However, the hitherto dominant philosophy of the modern age wants, as T.W. Adorno(1982:63)maintains, to eliminate the traditional moments of thinking. The historical dimensions of thought would be stripped off and the fictious, one-dimensional Now became the cognitive ground of all inner meaning. What is historic in thought, instead of heeding the timelessness of an objectified logic, was equated with superstition. Since the Enlightenment endeavors have been made to overcome the superstition and to develop objective science, universal morality and law and autonomous art according to their inner logic. One of these efforts was Marc-Antoine Jullien’s(1816-1817, trans. By Fraser, 1963)attempt to establish comparative education as positive science. Succeeding the Enlightenment legacy many modern positivists in comparative education have been trying to formulate general laws to explain educational operation independent of national and cultural tradition.
Our age has, as P. Heelas(1996:1)puts it, moved beyond tradition and entered a post-traditional or post-modern period. Such is the momentum of change on the threshold of the new millenium that the increasing rationality since the Enlightenment is conductive to the promotion of the order and control and the achievement of enhanced interconnectedness of the world in a unified system. Modern science and technology, specifically cyber-technology, have brought humankind to an institutionalized universal quasi world polity, wherein interdependence and globalization are the main forces in forming individual and collective identities. Rapid changes witnessed in human societies as Delors’ Report(1996:45)indicated, operate at two levels: there is growing internationalization but at the same time a search in many quarters for specific roots. “Education should therefore seek to make individuals aware of their roots so as to give them points of reference that enable them to determine their place in the world, but it should also teach them respect for other cultures(ibid:49). To help actualizing that end, comparative education should take tradition into serious considerations in its scientific study on the internationally valid law of educational development.

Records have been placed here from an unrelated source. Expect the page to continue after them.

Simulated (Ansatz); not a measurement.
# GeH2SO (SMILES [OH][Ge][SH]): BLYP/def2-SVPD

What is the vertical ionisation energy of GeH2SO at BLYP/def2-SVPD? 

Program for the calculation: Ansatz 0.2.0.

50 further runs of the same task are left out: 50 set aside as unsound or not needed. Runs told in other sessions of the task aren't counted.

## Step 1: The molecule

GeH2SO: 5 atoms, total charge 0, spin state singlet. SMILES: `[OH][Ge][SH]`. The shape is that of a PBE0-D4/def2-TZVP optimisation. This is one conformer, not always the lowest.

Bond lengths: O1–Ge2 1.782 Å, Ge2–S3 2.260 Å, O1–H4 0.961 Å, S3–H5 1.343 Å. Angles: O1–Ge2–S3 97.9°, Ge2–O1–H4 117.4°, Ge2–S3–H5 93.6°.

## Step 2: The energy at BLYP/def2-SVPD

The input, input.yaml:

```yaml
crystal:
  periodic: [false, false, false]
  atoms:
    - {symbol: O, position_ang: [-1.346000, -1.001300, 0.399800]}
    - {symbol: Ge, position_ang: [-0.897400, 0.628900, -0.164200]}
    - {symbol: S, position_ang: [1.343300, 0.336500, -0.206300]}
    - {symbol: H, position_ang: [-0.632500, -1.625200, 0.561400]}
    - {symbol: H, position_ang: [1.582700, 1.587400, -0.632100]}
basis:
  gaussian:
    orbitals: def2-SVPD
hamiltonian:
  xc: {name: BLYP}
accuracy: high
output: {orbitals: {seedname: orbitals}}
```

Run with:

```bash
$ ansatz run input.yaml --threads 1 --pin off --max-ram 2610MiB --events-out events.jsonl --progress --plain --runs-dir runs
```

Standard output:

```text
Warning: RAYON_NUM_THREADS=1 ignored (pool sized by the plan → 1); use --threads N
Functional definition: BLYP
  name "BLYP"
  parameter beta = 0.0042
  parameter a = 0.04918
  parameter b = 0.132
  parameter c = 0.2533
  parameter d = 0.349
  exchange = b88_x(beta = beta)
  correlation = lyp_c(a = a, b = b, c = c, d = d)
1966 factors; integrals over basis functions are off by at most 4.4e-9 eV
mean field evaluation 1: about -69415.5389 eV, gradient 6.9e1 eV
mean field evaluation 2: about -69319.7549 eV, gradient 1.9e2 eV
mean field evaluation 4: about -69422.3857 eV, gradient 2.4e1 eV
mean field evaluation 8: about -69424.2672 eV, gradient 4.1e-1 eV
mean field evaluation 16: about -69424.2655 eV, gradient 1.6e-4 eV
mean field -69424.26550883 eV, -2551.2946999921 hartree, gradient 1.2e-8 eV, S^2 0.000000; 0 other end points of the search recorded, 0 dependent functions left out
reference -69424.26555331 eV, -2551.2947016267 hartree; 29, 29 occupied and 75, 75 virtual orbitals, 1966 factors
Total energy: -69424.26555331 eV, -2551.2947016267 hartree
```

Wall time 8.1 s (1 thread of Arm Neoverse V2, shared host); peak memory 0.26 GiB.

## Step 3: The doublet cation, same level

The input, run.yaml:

II. “Tradition” in the Earlier Comparative Education
As Edward Shils(1981:12)notes, tradition in its most general sense means a traditum, -that is, anything which is transmitted handed down from the past. That what is transmitted from generation to generation constitutes, according to J. Zimmer(1990:609), the mediation of the origin and present time and stands in such a way for the contituity of cultural preservation. The tradition with its canonical authority from the cultural origin makes the social solidarity possible. Thus tradition is, as H. –G. Gadamer(1986:287)maintains, always part of us, “a model or exemplar, a recognition of ourselves which our later historical judgement would hardly see as a kind of knowledge, but as the simplest preservation of tradition.”
Traditional authority and superstitions were severely criticized by the Enlightenment philosophers in the 18th century. New ideas and new outlook on life were introduced for the emancipation of humanity. To that end, scientific study based on reason and experiment was emphasized in contrast to the obedience to the traditional order. The Enlightenment is, according to C. Frankel(1958:266), mainly responsible for the contemporary ideal of an objective, co-operative social science. Nurtured in the liberal and scientific spiritual climate of the Enlightenment, Marc-Antoine Jullien de Paris(1775-1848), generally considered Father of Comparative Education, attempted to develop the idea of comparative education as an almost positive science.(M.-A. Jullien de Paris, 1816-1817, S. Fraser, trans. 1963:41-42). By the application of comparative method, a method thought particularly by the Enlightenment philosophers as means to accelerate progress, Jullien intended to establish the positive principles of educational development with a view to throwing more light on the possible transference from one system to another with certain modifications. Once the principles of educational development are well-established, transposition of education from one country to another for purpose of improvement is possible. As a matter of fact, many educational comparativists in the 19th century, e.g. V. Cousin, Horace Mann, Matthew Arnold, had the common conviction that the transplantation and domestication of educational system with little modification was the suitable way to improve one’s own education, for general principles of education might be common to all nations and general laws of education must be made applicable to different countries(M. Noah & M. A. Eckstein, 1969:14-23). Canonical authority of tradition and cultural continuity were relatively neglected.
Michael Sadler was the first educational comparativist who firmly repudiated the idea of direct cultural and institutional borrowing from other countries. In his famous Guildford Lecture, Sadler uttered his famous dictum that the “ things outside the schools matters even more the things inside the schools, and govern and interpret the things inside”(cit. in P.E. Jones, 1969:50).Sadler’s major theoretical contribution to comparative education is, as H. J. Noah and M. A. Eckstein(1969:46)observe, “the axiom that schools of a society would be studied in the context of society.” The research in comparative education can not accordingly be detached from the tradition where the studied education system is embedded in .
Under the influence of Sadler, most of the comparative education works in the first half of 20th century were, as G.Z.F. Bereday(1964:25)observes, “concerned with social causes behind pedagogical scene.” Referring to Sadler’s early rationale for studying comparative education, N. Hans(1949)sought to identify the traditions that underlay national educational system. I. L. Kandel(1933)took national character and nationalism as key components in comparative education analysis. F.Schneider(1947:144-163)intended to analyze the underlying culture types of the studied education systems. They represented, as Noah and Eckstein(1969:56-57)maintain, forces and factors approach of the variations in education from country to country. Moreover, they proceeded, as Hans(1949:5)would say, “to discover the underlying principles which govern the development of all national systems of education.” They tried to describe and scrutinize the embedded traditions of the education system concerned. However, they left the traditions unchallenged. As A. R. Welch(1998:3)comments, the elucidated traditions in the comparative education works that time, though pretended to be universal, represented, however, the tradition of the élite. Insufficient attention was usually drawn to the traditions of the underprevididged, e.g. of the working class or of racial and ethnic minorities.